Originally written by Erik Thomas.
Synopsis:
After the slight letdown of Shadows Are Security, God’s warriors of commercial metal return with an improved and enjoyable but formulaic metalcore record for the masses.
Review:
To me, a band like As I Lay Dying, as with other bands like, say, Killswitch Engage, In Flames and even Bolt Thrower, Amon Amarth and such are the Big Mac of metal–it’s been around for ages, has not changed, won’t change but still when you crave one, it hits the spot perfectly.
Polished, (maybe overly so), catchy, full of hooks, choruses and soupy, melodic riffs and the expected ballads, An Ocean Between Us won’t garner any new AILD dying fans, but will certainly satiate the fans they already have. To these ears, it’s a more confident, focused record than Shadows Are Security, which seemed hesitant after the success of the excellent watershed album, Frail Words Collapse.
It’s as if the band are trying to fight off the likes of War of Ages, Still Remains, Destroy the Runner, Inhale/Exhale and other bands in the suddenly popular Christian metalcore genre that seemed to have copied AILD’s template. The band seems driven and angrier than before. Though of course, sugary Christian metalcore for Hot Topic shoppers, will never be really ‘angry’ per say, but Tim Lambesis seems a bit gruffer with slightly less accompanying clean croons, and drummer Jordan Mancino seems to be hitting the skins a bit harder, though that could be due to the still overly processed and synthetic production and mix (courtesy of Adam Dutkiewicz and Colin Richardson) the band utilizes.

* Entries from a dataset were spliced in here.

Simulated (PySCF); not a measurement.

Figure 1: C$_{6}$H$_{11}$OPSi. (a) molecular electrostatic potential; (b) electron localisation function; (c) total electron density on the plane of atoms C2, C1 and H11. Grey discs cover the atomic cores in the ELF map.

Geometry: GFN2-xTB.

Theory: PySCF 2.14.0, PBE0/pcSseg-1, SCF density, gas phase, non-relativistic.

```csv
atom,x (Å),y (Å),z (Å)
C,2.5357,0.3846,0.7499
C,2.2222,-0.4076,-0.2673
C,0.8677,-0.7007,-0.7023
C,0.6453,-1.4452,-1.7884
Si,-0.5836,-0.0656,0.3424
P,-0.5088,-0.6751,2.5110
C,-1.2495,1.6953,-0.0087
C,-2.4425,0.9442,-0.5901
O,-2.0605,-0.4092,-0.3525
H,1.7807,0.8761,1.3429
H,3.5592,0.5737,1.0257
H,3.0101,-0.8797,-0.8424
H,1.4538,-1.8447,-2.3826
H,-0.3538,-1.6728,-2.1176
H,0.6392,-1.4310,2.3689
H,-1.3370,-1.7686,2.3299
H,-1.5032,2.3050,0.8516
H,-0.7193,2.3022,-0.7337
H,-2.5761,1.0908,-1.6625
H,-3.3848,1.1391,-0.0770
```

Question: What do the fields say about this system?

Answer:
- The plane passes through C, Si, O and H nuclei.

Tracks like the thunderous opener (of course after the intro “Separation”) “Nothing Left”, surprising thrashers “Within Destruction”, “Comfort Betrays”, and “Bury Us All,” though still littered with the expected choruses and hooks, seem to rumble with a slightly more furious and determined gait. Of course there’s plenty of radio friendly / MTV fodder by way of the rather forgetful title track, “Forsaken”, ballad “I Never Wanted”, “The Sound of Truth” and closer “This Is Who We Are” and interludes (“Separation”, “Departed”) that will keep girls happy and move units for Metal Blade.
If you don’t like metalcore, especially overly produced, packaged, predictable Christian metalcore, you probably should not even be reading this review, but if you, like me, don’t mind a Big Mac once in while, even if there are billions served, As I Lay Dying have delivered a pretty quality effort that should see them continue to be the likeable darlings of the mainstream metal media.